I find it extremely droll how leftists with no memory are crowing about their great "victory."
George Bush tax cuts from 2001 and 2003 have now been made permanent for everyone except those making over $400,000. No more sunset, no more temporary extension. They are in place indefinitely.
Fishy, I always love seeing your "this is really a win for the Republicans" schtick. I used to think you were only channeling Cokie Roberts. Now I think you might actually BE Cokie Roberts! I had no idea you were a college hockey fan since you grew up in DC as the daughter of a Congressman and all that.
However, I had speculated that if you took the nominal rate of 250K during the Clinton admin and indexed it for inflation, you'd be somewhere in the 300K range nowadays. Pundits once again read my postings out here and ran with it, and it turns out the # is $397K. So, in real terms, tax rates are back to Clinton era levels. Some victory for Bushonomics....
Beyond you though, this agreement did finally clean up some annoying BS, like the constant AMT patch and the doc fix. I'm no fan of Itch McConnell, but he does deserve credit for agreeing to all that. That's why the package came in at 630Bn instead of 1T or so.

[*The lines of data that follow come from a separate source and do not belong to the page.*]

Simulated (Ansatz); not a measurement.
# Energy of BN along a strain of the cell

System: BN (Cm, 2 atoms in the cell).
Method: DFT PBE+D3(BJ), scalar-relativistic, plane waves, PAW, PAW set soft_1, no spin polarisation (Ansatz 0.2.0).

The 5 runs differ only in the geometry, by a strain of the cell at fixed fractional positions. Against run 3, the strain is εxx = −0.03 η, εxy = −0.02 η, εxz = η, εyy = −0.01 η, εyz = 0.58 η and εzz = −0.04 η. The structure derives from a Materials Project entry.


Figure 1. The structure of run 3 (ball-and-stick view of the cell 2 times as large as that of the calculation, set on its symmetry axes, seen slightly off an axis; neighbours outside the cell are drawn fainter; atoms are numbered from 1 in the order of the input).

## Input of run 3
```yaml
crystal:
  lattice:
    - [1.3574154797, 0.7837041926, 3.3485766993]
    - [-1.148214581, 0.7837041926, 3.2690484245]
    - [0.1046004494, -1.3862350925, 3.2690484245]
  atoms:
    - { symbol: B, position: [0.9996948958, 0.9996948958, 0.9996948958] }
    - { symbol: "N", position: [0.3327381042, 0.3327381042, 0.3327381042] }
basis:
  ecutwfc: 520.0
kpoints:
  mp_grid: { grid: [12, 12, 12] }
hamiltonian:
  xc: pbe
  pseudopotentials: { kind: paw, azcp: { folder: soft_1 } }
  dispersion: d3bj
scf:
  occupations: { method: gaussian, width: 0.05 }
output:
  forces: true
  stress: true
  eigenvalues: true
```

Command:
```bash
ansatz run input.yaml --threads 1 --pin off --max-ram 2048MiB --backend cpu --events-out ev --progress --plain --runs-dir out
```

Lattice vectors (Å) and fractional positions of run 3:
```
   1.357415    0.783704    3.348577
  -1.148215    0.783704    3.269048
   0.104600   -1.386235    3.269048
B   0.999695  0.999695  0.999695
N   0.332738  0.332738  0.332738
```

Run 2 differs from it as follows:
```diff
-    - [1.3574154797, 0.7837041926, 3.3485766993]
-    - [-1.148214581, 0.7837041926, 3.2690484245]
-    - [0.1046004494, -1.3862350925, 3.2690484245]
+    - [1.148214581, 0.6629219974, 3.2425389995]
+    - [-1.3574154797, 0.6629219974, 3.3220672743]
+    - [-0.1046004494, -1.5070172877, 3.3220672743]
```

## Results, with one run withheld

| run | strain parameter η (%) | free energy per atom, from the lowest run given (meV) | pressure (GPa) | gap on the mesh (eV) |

Lastly, my way out of this deficit would be to put ALL tax rates back at Clinton era levels, subject to a couple of tweaks like the AMT for example. However, even I wouldn't go so far as to have them all take effect immediately. Anything to be done has to be done on a phased in approach. Whether by design or by accident we might actually be on our way to doing that. Cutting or raising $1T dollars in one year is absurd. Its not possible to do in an era of recovering growth. Do that and you get the UK, which will be in austerity and flat growth for a decade when its all projected to be over in 2018 by their govt's own projections. IMHO the budget can sustain a little over half of the yearly deficit, so about 500-600Bn, in tax hikes/spending cuts. After that the remaining gap has to be closed by a growing economy. We'd all like 5% GDP growth and 300K jobs per month, but 2.3% GDP growth and 175K jobs a month will get us there eventually too. The balancing act is deficit reduction vs growth, and we have to defer to growth in that trade off.